Use pretrained AWD_LSTM for caption generation

I am trying to implement the “Show, Attend and Tell” paper. I thinking about the possibility of using the AWD_LSTM pre-trained language model for caption generation.

Firstly, I want to know whether my approach for using pre-trained model is correct, here is the code:

## language data bunch
data_lm = (TextList.from_df(df=metadata,path='.',cols='labels')

# create learner object
learn = language_model_learner(data_lm, AWD_LSTM, drop_mult=0.3,pretrained=True)

# fine tune model
learn.fit_one_cycle(8, 1e-2, moms=(0.8,0.7))

# save model parameters'fine_tuned_LM')

## load model parameters
pretrained_lstm = AWD_LSTM(vocab_size, emb_sz=812, n_hid = 512,n_layers= 1)

wgts = torch.load('models/fine_tuned_LM.pth')
params = list(zip(wgts.items(),pretrained_lstm.state_dict().items()))

for p in params:
    name = p[1][0]
    pretrained_lstm.state_dict()[name] = p[0][1]

I have a few questions on this:

  1. I have to pass a modified hidden state, the output of the attention model. How do I do that?

  2. Since I using a pre-trained language model, it supposes to store vocabulary (word to index mapping). How this vocabulary information is stored.

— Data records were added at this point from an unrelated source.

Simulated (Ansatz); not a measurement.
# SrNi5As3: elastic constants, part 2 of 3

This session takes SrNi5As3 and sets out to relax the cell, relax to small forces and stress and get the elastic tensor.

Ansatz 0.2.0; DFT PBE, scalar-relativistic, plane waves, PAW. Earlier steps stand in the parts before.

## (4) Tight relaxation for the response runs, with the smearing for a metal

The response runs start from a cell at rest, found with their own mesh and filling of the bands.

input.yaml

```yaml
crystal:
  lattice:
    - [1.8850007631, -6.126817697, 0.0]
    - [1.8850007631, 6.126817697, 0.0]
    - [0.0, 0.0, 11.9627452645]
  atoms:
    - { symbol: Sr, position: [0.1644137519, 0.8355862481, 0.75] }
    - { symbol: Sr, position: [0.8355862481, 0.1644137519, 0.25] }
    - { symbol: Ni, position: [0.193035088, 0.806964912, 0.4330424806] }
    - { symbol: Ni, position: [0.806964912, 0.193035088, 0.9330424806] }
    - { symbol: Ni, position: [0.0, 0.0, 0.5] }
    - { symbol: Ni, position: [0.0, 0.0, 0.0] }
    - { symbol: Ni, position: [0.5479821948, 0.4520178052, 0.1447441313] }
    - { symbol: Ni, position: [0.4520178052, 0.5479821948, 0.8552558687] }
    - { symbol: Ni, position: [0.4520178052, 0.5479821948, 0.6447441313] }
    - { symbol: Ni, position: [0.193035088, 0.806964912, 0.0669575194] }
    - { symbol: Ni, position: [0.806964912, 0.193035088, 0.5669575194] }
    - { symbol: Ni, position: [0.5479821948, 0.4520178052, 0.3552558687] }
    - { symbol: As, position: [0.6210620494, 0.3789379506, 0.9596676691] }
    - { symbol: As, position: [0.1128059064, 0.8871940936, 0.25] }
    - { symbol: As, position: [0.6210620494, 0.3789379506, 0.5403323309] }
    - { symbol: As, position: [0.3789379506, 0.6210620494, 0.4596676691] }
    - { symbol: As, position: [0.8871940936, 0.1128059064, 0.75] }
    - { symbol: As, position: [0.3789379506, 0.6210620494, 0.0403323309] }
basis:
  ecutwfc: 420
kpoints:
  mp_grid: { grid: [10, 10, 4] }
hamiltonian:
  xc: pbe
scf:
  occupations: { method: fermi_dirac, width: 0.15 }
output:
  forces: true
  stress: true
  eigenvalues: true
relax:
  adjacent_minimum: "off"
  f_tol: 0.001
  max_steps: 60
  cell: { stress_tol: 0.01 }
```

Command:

  3. It is enough to load just ‘fine_tuned_LM_Encoder’ or I should load entire ‘fine_tuned_LM’. In IDMB sentimental analysis tutorial, it was used for classification but for my case goal is text generation. I believe the entire model should be loaded.

  4. Since I used AWD_LSTM loaded with wiki-103 weights, I had to same architecture but when I initiated with different hyperparameters (emb_sz=812, n_hid = 512) and loaded my fine-tuned weights it did not throw an error as such. I am confused about what is going on inside it.